Just up the creek from my cabin is one of the remaining wooden trestles on the former South Pacific Coast Railroad (in 1887 the railroad became Southern Pacific). This is the Shady Gulch Trestle.

Not only does this trestle still exist but is still used for rail service on the Big Trees and Pacific Railway.

Shady Gulch Trestle with the Highway 9 concrete bridge (1930) in the foreground. The dirt road to the right is the former Eben Bennett toll road. The concrete highway bridge replaced the toll road.

The original trestle was built in 1875 to span Shady Gulch. At the time, the line was built for the narrow gauge South Pacific Coast Railroad. When Southern Pacific acquired the line they rebuilt the trestle in 1905 to accommodate standard gauge.

The trestle of today very much looks like the original narrow gauge trestle of the late 19th century, sans graffiti of course.

The afternoon Felton-bound Big Trees and Pacific crossing the Shady Gulch Trestle. This tourist train tends to stop traffic on Highway 9.

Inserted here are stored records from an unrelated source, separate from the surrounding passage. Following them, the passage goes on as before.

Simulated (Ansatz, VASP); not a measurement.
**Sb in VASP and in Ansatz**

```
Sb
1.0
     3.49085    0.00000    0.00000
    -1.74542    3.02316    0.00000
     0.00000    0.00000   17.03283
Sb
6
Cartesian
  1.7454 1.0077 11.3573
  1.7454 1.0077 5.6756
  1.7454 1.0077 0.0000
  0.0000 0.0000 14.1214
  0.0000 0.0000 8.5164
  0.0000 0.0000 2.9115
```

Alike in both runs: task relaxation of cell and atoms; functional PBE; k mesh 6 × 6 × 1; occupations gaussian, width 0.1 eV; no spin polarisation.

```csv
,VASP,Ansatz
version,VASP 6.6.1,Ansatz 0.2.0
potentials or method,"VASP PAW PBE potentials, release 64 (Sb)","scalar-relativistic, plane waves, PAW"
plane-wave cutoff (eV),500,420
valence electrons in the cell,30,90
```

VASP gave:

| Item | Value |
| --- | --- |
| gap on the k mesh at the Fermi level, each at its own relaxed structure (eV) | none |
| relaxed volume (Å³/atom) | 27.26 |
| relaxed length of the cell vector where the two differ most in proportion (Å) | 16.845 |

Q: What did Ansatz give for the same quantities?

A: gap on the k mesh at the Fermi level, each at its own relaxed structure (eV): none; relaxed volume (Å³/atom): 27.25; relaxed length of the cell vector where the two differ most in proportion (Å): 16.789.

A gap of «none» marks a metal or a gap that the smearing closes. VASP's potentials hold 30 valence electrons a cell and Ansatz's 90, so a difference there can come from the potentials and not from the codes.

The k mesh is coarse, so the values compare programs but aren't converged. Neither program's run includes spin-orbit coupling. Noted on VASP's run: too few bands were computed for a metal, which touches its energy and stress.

My father spend his childhood summers in the cabin in the 1930, 40s, and 50s. He would tell me of the time a freight would be climbing the grade on the trestle on their way to Felton on a foggy summer’s morning. The wet track would cause the locomotive’s driving wheels to slip. And after many slips and the hyperbolic “chuff-chuff-chuff” of the stream exhaust, the train would back down the grade, sanding the track as they reversed. The freight would make another attempt, this time slowly with the sanded rails helping the drivers grip the steel. And off they went to Felton.

There is a single one car pull off on the north side of the highway bridge. I made three attempts to sketch the trestle but was foiled by a camper van that was camped out in the spot.

Was this guy going to spend the night here? On my third attempt of the day, in late afternoon, the van was finally gone and I was able to park, set up my sketching chair, and start my sketch of the trestle.

I timed my sketching time with the Felton bound afternoon Big Trees and Pacific train.